Ghana Must Take Advantage of Continental Free Trade Agreement – AGI
The Association of Ghana Industries (AGI) has said Ghana needs to strategically position itself to take advantage of the Continental Free Trade Area Agreement.
Parliament last week ratified the agreement making Ghana the third country to do so after its signing in Rwanda in March.
The UN Economic Commission for Africa (UNECA) has estimated the agreement’s implementation could increase intra-African trade by 52 percent by 2022, compared with trade levels in 2010.
The agreement is set to be signed by all 55 member states of the African Union, bringing together 1.2 billion people with a combined gross domestic product (GDP) of more than $2 trillion.
The draft agreement commits countries to removing tariffs on 90 percent of goods, with 10 percent of “sensitive items” to be phased in later.
The agreement will also liberalise services and aims to tackle so-called “non-tariff barriers” which hamper trade between African countries, such as long delays at the border.
Eventually, free movement of people and even a single currency could become part of the free trade area.
Commenting on Parliament’s ratification of the agreement in a Starr Business interview on the sidelines of the first quarter Business Barometer report the CEO of AGI Seth Twum Akwaboah said there must be a well thought out strategy to take advantage of the agreement.
“We need to improve our productive capacity so that as others are exporting into our market, we also export into others’ market,” he told Starr Business’ Fred Dzakpata. “If your environment is not competitive, then you will be at the losing side because all the goods will be shipped into your market whereas you couldn’t.”
The essence of the agreement, he said “is for countries to specialize in certain areas that they have peculiar advantage.”
Thus, he noted if Ghana has advantage in certain areas “we should be able to produce them in large volume and export” as the Ghanaian market in certain sectors will also be taken up by others.

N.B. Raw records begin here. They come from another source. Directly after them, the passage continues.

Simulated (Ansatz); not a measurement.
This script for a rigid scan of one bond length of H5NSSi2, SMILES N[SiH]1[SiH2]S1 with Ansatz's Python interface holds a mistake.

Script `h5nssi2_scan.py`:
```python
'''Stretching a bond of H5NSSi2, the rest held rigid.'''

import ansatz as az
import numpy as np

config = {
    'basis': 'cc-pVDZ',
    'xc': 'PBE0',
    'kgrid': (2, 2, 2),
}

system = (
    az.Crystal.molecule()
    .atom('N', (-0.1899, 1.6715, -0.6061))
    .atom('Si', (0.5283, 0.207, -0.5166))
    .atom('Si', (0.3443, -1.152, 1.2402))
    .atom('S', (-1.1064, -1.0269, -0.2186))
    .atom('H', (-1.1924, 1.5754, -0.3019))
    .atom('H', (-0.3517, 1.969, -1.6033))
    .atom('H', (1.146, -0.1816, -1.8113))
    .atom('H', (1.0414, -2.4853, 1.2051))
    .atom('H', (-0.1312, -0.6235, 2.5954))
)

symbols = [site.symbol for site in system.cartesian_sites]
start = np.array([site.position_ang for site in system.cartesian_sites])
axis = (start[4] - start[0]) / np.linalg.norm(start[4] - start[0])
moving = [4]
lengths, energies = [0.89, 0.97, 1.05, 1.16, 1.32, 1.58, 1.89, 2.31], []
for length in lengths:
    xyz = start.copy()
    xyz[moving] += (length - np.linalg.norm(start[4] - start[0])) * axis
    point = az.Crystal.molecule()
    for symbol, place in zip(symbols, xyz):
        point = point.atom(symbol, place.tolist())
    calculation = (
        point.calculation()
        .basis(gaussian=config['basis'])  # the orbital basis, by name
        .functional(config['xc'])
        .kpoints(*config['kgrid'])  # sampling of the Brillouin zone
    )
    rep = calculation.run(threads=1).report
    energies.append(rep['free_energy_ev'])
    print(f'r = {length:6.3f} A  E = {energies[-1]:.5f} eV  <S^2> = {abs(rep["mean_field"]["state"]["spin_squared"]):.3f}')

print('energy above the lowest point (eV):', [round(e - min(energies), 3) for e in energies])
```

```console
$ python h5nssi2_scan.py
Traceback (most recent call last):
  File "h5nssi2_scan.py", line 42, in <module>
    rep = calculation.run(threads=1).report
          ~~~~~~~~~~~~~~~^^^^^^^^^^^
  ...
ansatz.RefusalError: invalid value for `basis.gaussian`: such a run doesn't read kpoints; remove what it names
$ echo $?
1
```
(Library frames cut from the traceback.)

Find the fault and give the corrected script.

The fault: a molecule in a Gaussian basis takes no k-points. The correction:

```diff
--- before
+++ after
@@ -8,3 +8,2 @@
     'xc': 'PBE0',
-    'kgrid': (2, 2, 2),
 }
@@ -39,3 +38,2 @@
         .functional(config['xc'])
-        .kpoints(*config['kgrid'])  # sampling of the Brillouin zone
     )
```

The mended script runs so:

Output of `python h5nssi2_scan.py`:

“But as long as we are able to export and generate export revenue, we don’t also mind when others come to our market. The problem comes when you don’t prepare well enough, you don’t develop your productive capacities, you are not able to identify areas where you have competitive advantage and take full advantage of it, when that happens then you became a loser and I think that is what we should guard against it,” he stated.